Francis Galiegue <fg@one2team.net> writes

Here below there is proposal how the committags support could look like
for gitweb _user_, which means how to configure gitweb to use (or do not
use) committags, how to configure committags, and how to define new
committags.

Committags are "tags" in commit messages, expanded when rendering commit
message, like gitweb now does for (shortened) SHA-1, converting them to
'object' view link. It should be done in a way to make it easy
configurable, preferably having to configure only variable part, and not
having to write whole replacement rule.

Possible committags include: _BUG(n)_, bug _#n_, _FEATURE(n),
Message-Id, plain text URL e.g. _http://repo.or.cz_, spam protecting
of email addresses, "rich text formatting" like *bold* and _underline_,
syntax highlighting of signoff lines.

I think it would be good idea to use repository config file for
setting-up repository-specific committags, and use whatever Perl
structure for global configuration. The config language can be
borrowed from "drivers" in gitattributes (`diff' and `merge' drivers).

So the example configuration could look like this:

[gitweb]
committags = sha1 signoff bugzilla

[committag "bugzilla"]
match = "\\b(?:#?)(\\d+)\\b"
link = "http://your.bugzilla.fqdn.here/show_bug.cgi?id=$1"

where 'sha1' and 'signoff' are built-in committags, committags are
applied in the order they are put in gitweb.committags; possible actions
for committag driver include:
* link: replace $match by '_<a href="$link">_$match_</a>_'
* html: replace $match by '_$html_'
* text: replace $match by '$text'
where '_a_' means that 'a' is treated as HTML, and is not expanded
further, and 'b' means that it can be further expanded by later
committags, and finally is HTML-escaped (esc_html).

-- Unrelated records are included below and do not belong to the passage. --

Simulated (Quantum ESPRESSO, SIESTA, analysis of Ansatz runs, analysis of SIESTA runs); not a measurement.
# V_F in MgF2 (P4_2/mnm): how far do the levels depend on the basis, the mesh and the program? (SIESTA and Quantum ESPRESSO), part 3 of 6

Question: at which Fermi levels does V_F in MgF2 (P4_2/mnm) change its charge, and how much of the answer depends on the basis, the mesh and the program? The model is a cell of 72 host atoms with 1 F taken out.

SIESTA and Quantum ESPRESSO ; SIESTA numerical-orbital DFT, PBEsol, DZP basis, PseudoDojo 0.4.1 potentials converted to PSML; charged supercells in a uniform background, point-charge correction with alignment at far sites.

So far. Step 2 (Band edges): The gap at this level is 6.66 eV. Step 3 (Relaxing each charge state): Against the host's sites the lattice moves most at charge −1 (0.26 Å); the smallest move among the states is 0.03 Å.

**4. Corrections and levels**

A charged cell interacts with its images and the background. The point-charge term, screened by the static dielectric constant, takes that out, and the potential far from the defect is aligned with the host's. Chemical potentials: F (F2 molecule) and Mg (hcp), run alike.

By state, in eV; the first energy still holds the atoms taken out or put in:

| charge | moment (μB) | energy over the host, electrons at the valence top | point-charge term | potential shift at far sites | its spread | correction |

What do you think about this?
--
Jakub Narebski
Poland
--

To: Jakub Narebski <jnareb@...>
Cc: <git@...>
Date: Saturday, November 8, 2008 - 4:02 pm

Your proposal goes much further than my initial question, but I thought I'd

I don't understand what the "signoff" builtin is : is that a link to see only
commits "Signed-off-by:" a particular person?

If so, might I suggest that an "alt" tells "Only show commits signed off by
this person"?

And also, what about the sha1 builtin? AFAIK, a SHA1 can point to a commit, a
tree, and others... In fact, it points to any of these right now, but how
would you tell apart these different SHA1s in a commit message? The only
obvious use I see for it is the builtin "Revert ..." commit message, that the
commiter _can_ override...

Or would that be:

my $sha1_re = qr/[a-z[0-9]{40}/;

/(?:(?i:commit\s+))?\b($sha1_re)\b/ => [link to commit $1]
/(?:(?i:tree\s+))\b($sha1_re)\b)/ => [link to tree $1]
/(?:(?:tag\s+))\b($sha1_re)\b)/ => [link to tag $1]

Finally, is there any reason to think that a sha1 or signoff committag will

What use do you see for the html match? Just asking...

And I don't see what you '_a_' and '_b_' are about...

--
fge
--

To: Francis Galiegue <fg@...>
Cc: <git@...>
Date: Saturday, November 8, 2008 - 6:35 pm

Like in example with 'link' rule, not having to write whole
<a href="http://example.com/bugzilla.php?id=$1">$&</a>

Committags doesn't need to be replaced by links. In this case I meant
here using 'signoff' class for Signed-off-by: (and the like) lines, by

SHA1 (or shortened SHA1 from 8 charasters to 40 characters, or to be
even more exact something that looks like SHA1) is replaced by link
to 'object' view, which in turn finds type of object and _redirect_
to proper view, be it 'commit' (most frequent), 'tag', 'blob' or 'tree'.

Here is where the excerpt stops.